Background: Katherine Stange describes Schmidt arrangements in "Visualising the arithmetic of imaginary quadratic fields", arXiv:1410.0417. Given an imaginary quadratic field $K$, we study the Bianchi group $\mathrm{PSL}_2(\mathcal{O}_K)$, which is the group of Möbius transformations with coefficients in the ring of integers of $K$. The image of $\mathbb R$ under a group element is called a $K$-Bianchi circle, and the set of $K$-Bianchi circles is called a Schmidt arrangement.

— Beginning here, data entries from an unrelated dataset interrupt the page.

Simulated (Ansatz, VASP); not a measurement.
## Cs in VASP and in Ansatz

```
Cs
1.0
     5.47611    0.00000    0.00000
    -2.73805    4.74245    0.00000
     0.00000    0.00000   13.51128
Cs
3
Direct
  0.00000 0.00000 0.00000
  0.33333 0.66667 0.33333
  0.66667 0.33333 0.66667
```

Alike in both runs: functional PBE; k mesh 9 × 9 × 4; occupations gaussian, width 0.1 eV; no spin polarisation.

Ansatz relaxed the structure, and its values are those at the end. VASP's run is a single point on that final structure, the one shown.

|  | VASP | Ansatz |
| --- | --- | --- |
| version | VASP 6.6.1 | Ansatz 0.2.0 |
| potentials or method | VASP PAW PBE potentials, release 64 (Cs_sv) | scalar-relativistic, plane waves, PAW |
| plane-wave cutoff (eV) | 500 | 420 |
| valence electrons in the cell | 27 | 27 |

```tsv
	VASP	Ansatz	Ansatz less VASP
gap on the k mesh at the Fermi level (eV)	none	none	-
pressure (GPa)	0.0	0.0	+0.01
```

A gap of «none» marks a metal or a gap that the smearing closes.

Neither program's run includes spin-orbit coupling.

Here's an example from Stange's image gallery, taking $K=\mathbb Q(\sqrt{-7})$ and drawing all circles with curvature up to $30\sqrt 7$ that intersect the fundamental domain of $\mathcal{O}_K$:

My question: How can I recreate such images for arbitrary $K$, starting from rational integer arithmetic? What algorithms would I need to write C++ code from scratch to enumerate a Schmidt arrangement? (I prefer not to pull a Sage package off the shelf.)
It's a straightforward task to implement the basic arithmetic operations of $K$, $\mathcal{O}_K$, and $\mathrm{GL}_2(\mathcal{O}_K)$. Then, a brute-force approach is to generate lots of matrices in $\mathrm{GL}_2(\mathcal{O}_K)$, check if each has determinant $1$, and if so, draw the appropriate circle. There are many problems with this brute-force approach:
- It wastes most of its time inspecting matrices without determinant $1$, especially as we search for large-norm coefficients and high-curvature circles.
- It also wastes time on circles that are outside the bounds of the illustration.
- It revisits many group elements that generate the same circle. We should quotient out the stabilizer of $\mathbb R$, namely the modular group $\mathrm{PSL}_2(\mathbb Z)$.
- It's unclear how many matrices need to be tested before we can say that we've enumerated all the circles in a diagram like Stange's.
Whenever I reach for a more clever approach, I'm slowed down by the fact that $\mathcal{O}_K$ isn't necessarily a unique factorization domain, and even when it is, it isn't necessarily Euclidean. How can we enumerate something like $\mathrm{PSL}_2(\mathcal{O}_K)$ with reasonable efficiency when $K$ is so unruly?
Edit: To explain my last remark, we're looking for matrices $\pmatrix{a&b\\c&d}$ with coefficients in $\mathcal{O}_K$ where $ad-bc=1$. Each row and column of such a matrix consists of two coprime numbers. How does one enumerate pairs of coprime numbers in a non-Euclidean ring? (Or is this the wrong sub-problem to tackle?)